The only problem is they scuttle away when the light is switched on

Rolls-Royce is developing tiny “cockroach” robots that can crawl inside aircraft engines to spot and fix problems.

The miniature technology can improve the way maintenance is carried out by speeding up inspections and eliminating the need to remove an engine from an aircraft for repair work to take place.

Rolls-Royce technology specialist James Kell said: "They could go off scuttling around reaching all different parts of the combustion chamber."

Speaking at the Farnborough International Airshow in England, Kell added that the robots could save engineers a lot of time.

“If we did it conventionally it would take us five hours; with these little robots, who knows, it might take five minutes”, he added.

Rolls-Royce has teamed up with robotics experts at Harvard University in the U.S. and the University of Nottingham and the idea was developed from existing "robot bugs."

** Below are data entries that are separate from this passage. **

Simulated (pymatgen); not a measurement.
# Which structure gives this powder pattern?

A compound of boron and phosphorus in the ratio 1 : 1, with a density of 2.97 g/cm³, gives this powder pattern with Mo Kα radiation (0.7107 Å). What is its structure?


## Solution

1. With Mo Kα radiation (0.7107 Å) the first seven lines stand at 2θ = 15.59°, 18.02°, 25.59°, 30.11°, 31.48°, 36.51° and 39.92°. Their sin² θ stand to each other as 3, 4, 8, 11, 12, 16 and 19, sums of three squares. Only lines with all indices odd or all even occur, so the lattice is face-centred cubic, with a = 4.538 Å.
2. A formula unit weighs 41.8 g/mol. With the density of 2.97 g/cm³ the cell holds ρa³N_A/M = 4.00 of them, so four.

The next step is to mount cameras on the robots and scale them down to a 15-millimeter size. De Rivaz said that once the robots had performed their duty they could be programmed to leave the engine or could simply be “flushed out” by the engine itself.

Also under development are “snake” robots that are flexible enough to travel through an engine like an endoscope. These would enter through a combustion chamber and would inspect the damage and remove any debris. The second “snake” would deposit a patch repair that would sit temporarily until the engine was ready for full repair.

No schedule is placed on when the crawling robots will be available, but already in development is a “remote bore blending robot” to fix damage to compressor blades in the engine that Rolls-Royce said engineers should be using within two years.